I called the golf course and asked the person who answered the phone if he would have Guy Perkins to call me when he could. I never indicated there was an emergency. What I intended to happen but didn't communicate very well was for Guy to call me when he came back to the clubhouse and before he left for home.
The person with whom I spoke took my message to mean he needed to call home right away. He took it to mean there was an emergency, so he jumped on his golf cart and rushed to find Guy. Across the course he came, according to Guy, as if his cart was driving him, headed for the foursome. "Guy," he said in a very anxious tone, "you need to call home."

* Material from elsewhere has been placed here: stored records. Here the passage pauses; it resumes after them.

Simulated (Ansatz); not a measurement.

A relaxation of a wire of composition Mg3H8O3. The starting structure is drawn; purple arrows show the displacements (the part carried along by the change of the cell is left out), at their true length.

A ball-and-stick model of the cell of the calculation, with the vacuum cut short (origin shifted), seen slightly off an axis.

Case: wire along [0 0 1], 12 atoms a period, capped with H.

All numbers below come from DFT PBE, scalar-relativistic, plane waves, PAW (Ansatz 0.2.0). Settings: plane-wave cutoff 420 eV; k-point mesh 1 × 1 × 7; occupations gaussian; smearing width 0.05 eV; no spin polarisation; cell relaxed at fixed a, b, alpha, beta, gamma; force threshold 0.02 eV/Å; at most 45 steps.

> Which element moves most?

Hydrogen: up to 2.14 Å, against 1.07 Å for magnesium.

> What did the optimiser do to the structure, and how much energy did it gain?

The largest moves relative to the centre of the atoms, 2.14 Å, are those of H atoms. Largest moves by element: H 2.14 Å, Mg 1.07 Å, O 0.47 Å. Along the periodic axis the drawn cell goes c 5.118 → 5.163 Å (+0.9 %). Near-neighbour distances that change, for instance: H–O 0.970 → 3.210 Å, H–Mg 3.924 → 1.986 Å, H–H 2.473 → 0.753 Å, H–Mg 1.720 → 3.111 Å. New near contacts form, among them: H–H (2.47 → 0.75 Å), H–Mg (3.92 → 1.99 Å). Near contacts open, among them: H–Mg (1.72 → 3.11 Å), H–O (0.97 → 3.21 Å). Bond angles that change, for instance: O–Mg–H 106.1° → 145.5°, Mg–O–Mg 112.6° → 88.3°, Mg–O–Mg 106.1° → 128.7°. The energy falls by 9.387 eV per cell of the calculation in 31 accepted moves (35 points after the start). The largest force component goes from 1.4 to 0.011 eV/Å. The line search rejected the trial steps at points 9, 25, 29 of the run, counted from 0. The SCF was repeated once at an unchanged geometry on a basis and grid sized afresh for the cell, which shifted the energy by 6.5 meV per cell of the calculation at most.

Naturally, Guy and the others thought something dreadful had happened. They each offered to go with him to make the call just in case there was bad news. Rather than taking the golf cart the players had rented, Guy jumped on with the man from the clubhouse, and off they went, leaving the others to speculate what might be wrong. He described how his heart was racing, thinking something had happened to the children or someone else. "I expected the worst. Carol wouldn't have called unless something was wrong," he said he told the driver.
The anticipation was high as he dialed the number (long before cell phones) and waited for my voice. "What's wrong," he said as soon as I answered the phone. "Wrong?" I asked. "Nothing is wrong."
"What do you mean nothing is wrong?" he said, sounding disappointed. "Why did you call me?" I assured him that I didn't expect him to leave his game and call me immediately. By then, I hated to tell him the reason for the call, but I had no choice. I continued, "Well, what I wanted was for you to stop by the fruit stand and bring me some bananas. I want to make banana pudding." He was flabbergasted. "You called me off the golf course for bananas?" I guess that is exactly what I did, but it wasn't my fault!
When he returned to the greens and had to tell the other fellows why I had called, they never let him live it down. After every game for weeks, they asked if he needed to get bananas. Of all the things I have done, he says that this incident stands out as one of the most frightening moments he has experienced and the most ridiculous. By the way, Guy hates banana pudding!